Was 2013 the best year of Serena Williams’ magnificent career?

The world No. 1 won 11 titles and two Grand Slams.
(Getty Images)
(Getty Images)
Serena Williams finished 2013 with 11 titles, two Grand Slams, 78 overall wins and a decisive finish atop the WTA rankings. At 32, did the American tennis star just complete the greatest season of her career?
Two reasons it’s not Serena’s best year ever:
1. She failed to make the semifinals at two Grand Slams. Serena lost in the quarters of the Australian Open to Sloane Stephens and was stunned in the fourth round of Wimbledon by Sabine Lisicki. In both matches, she was up a break in a decisive set and appeared on the way to cruising into the next round, but failed to close in both. Over the past two seasons, the only person capable of beating Serena has been Serena.
2. In 2002, she won three Grand Slams. In 2013, Serena won two, a total she’s matched in four other years (2003, 2009, 2010 and 2012). The other tournaments are nice, but when discussing the greatest players ever, you don’t look at their Premiere Mandatory results. Grand Slams are the currency of tennis greatness and 3 > 2.
(Getty Images)
(Getty Images)
Five reasons it might be:
1. Serena’s 78 wins in 2013 are 20 more than she had in any other season. Twenty!
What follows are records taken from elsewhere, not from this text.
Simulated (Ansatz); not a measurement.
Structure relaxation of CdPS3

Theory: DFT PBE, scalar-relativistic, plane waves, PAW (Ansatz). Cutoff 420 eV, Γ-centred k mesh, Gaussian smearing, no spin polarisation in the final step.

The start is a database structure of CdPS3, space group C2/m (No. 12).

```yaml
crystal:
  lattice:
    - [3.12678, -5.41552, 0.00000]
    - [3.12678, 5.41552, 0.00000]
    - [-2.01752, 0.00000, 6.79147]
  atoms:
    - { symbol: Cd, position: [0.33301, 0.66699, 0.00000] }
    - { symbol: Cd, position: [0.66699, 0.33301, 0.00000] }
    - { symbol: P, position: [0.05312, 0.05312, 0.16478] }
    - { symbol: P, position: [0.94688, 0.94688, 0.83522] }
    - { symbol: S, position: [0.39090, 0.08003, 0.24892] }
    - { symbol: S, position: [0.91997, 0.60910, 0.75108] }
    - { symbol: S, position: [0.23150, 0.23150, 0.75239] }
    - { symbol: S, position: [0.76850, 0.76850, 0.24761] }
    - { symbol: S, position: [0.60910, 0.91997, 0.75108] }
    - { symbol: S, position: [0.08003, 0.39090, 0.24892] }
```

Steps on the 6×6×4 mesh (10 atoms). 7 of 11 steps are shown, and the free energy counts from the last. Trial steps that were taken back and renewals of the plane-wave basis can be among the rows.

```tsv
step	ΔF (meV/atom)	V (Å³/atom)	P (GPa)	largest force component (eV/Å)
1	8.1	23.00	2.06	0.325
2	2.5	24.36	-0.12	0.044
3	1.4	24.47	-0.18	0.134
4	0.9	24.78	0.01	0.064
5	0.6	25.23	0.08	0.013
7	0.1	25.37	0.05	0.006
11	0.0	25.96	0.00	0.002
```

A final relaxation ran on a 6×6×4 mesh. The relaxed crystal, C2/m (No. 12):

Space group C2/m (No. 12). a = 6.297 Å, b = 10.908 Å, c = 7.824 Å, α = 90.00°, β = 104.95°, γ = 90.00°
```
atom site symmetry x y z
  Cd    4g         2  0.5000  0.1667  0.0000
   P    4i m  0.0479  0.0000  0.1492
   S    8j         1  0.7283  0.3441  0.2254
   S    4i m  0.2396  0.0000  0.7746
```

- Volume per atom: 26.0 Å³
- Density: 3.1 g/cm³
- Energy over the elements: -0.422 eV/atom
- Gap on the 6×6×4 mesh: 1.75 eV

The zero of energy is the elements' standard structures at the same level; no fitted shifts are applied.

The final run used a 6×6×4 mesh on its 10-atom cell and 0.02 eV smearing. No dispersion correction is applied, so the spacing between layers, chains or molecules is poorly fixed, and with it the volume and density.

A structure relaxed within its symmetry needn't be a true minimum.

2. Her 11 tournament titles and 13 finals are the most of her career. (In 2002, she had eight and 11, respectively.) From 2010-2012, Serena won a total of 11 tournaments. Also, the 11 wins are the most for any WTA player since Martina Hingis had 12 in 1997. The last player to win more than 11 before Hingis was Steffi Graf in 1989.
3. Serena’s 95% winning percentage is the highest of her career, eking out the 94% she had with last year’s 58-4 mark.
(Getty Images)
(Getty Images)
4. She won in Miami, Madrid, Rome, Canada, Beijing and at the WTA Championships. That’s six wins in Mandatory Premiere and Premier 5 tournaments. In the past eight years, Serena won seven titles in those tournaments. She also took home her first French Open title in more than a decade.
5. Rankings points are arbitrary and confusing. But this isn’t: Serena had 13,260 rankings points in 2013. World No. 2 Victoria Azarenka had 8,046. The gap between Serena and Vika (5,014 points) is about the same as the one between Vika and world No. 16 Ana Ivanovic.
(AP)
(AP)
One reason it is absolutely, positively Serena Williams’ best year ever:
She’s 32 years old. Steffi Graf won one Grand Slam after turning 28 and retired almost immediately after turning 30. Chris Evert didn’t win a Slam after turning 31. Even the greatest older tennis player in women’s history, Martina Navratilova, could only tally two Grand Slams at 30, plus a career-capping Wimbledon title at 33.
Serena is 12 months away from being old enough to crack the top 10 list of oldest players to win a WTA title. At an age when the players she’s chasing down in the history books were either in the twilight of their careers or out of the game altogether, Serena is having a second prime. For years, people said she wasn’t interested enough in tennis and was sacrificing her place in tennis history because of she wasn’t committed to the game. It seems that Serena knew what was best all along. Taking her foot off the throttle at 24 may have kept her fresh for her early-30s. At a time when other players are dialing back their schedules, Serena played the most matches of her career.
What Serena Williams is doing at her age is unprecedented. Many have dominated the game when they were young. None have been atop the tennis world like in their 30s like Serena.